Yes, important point. But I mean the first read, after the write. There are ways to know if this is the case, like for instance WaitForMultipleObjects in some cases, or locking in other cases.
Or is even this wrong?
Again, compiler fences don't offer any guarantees on when the updated value will be read; they just guarantee that whenever you read the value, previous memory operations will have completed (e.g. after you read the "shared counter" you know that previous writes to the data structure it protects have finished).
In x86(_64), what guarantees that you will read the value after it has been written to is the strong memory model enforced by the cache subsystem. When you want to read a value, the CPU will check with the cache which will have an Invalid
line (since the CPU that wrote to the value will have the same line in Modified mode; or Exclusive if it wrote it back to higher level cache or main RAM) or won't have the line at all, and will have to fetch it.

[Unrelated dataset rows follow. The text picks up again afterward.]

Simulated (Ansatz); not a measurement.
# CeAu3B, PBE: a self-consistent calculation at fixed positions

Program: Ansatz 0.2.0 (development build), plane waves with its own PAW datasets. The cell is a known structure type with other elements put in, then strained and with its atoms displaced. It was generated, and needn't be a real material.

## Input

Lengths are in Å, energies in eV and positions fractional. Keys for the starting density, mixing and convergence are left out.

The distinction is important since different CPU architectures have different memory models and, while compiler fences are enough in x86(_64) they might not be in other ones (e.g. ARM) which might need CPU fences to properly synchronize data between CPU cores.
I'm not sure what you mean by
There are ways to know if this is the case, like for instance WaitForMultipleObjects in some cases, or locking in other cases.
but if you are referring to Semaphores, Mutexes and the like, they are higher level synchronization structures implemented in terms of fences and/or atomics at the low level (+ OS/kernel space data structures to keep a record to what to notify, etc.).